Gary Sick

Senior Research Scholar,School of International and Public Affairs
Executive Director, Gulf/2000 Project
International Affairs Building, Room 1111
Phone: 212-854-1788
ggs2@columbia.edu
http://sipa.columbia.edu/academics/directory/ggs2-fac.html

Gary Sick received a PhD from Columbia University in 1973. He is the author of All Fall Down: America's Tragic Encounter With Iran (Random House 1985) and October Surprise: America's Hostages in Iran and the Election of Ronald Reagan (Random House 1991). He is also the co-editor of four books on the Persian Gulf published by the Gulf/2000 project and Palgrave (formerly St Martin's) Press in New York.

Gary Sick served on the National Security Council under Presidents Ford, Carter, and Reagan. He was the principal White House aide for Iran during the Iranian Revolution and the hostage crisis. Sick is a captain (ret.) in the U.S. Navy, with service in the Persian Gulf, North Africa, and the Mediterranean. He was the deputy director for International Affairs at the Ford Foundation from 1982 to 1987, where he was responsible for programs relating to U.S. foreign policy, and . is a member (emeritus) of the board of Human Rights Watch in New York as well as founding chairman of its Middle East and North Africa advisory committee.

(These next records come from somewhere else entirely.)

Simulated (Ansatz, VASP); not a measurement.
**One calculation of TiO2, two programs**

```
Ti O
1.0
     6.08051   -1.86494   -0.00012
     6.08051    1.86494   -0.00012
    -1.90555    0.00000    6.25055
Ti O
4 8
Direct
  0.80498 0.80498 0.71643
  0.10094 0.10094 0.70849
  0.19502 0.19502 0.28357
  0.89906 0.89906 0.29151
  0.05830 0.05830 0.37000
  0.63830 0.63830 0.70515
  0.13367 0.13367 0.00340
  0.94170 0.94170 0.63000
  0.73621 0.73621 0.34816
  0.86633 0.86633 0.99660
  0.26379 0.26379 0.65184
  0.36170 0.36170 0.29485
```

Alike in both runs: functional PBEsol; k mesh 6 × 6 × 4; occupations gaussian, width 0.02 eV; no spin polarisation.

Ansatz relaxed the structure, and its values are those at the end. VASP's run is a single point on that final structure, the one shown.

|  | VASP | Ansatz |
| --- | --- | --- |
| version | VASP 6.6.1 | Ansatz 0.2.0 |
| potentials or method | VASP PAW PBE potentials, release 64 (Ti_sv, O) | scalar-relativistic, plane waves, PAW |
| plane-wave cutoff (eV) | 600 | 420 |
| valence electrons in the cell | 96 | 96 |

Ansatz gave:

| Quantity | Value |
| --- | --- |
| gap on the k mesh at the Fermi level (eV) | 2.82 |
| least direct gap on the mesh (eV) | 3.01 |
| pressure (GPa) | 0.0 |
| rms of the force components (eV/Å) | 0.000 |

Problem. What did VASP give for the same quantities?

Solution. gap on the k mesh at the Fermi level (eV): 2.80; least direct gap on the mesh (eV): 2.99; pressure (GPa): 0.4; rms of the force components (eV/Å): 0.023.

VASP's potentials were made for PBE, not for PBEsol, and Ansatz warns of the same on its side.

Gary Sick is the executive director of Gulf/2000, an international research project on political, economic, and security developments in the Persian Gulf.

The Gulf/2000 Project is sponsored by the School of International and Public Affairs at Columbia University in New York City. The Gulf/2000 project addresses major issues concerning the Gulf region on a multi-dimensional basis. Its four main objectives are: A) To establish a network of specialists from every Gulf country and throughout the world to exchange information and expertise on important issues, regardless of political or ideological affiliation. B) To organize a series of conferences and workshops. C) To establish and maintain an electronic library, research facility and live information exchange on the Internet, accessible to all participants in the project. D) To commission a series of research papers from experts in the field to examine long-term trends affecting the future stability and security of the Persian Gulf region. These papers serve as the intellectual agenda for the workshops and are edited and published as research texts.

The initial inspiration and startup funding for the project was provided by the W. Alton Jones Foundation and the Rockefeller Foundation. Today, major funding is provided by the Ford Foundation, with additional support from the John D. and Catherine T. MacArthur Foundation, the Carnegie Corporation of New York, The Open Society Institute of the Soros Foundation, and the ExxonMobil Foundation. The project is not associated with any government.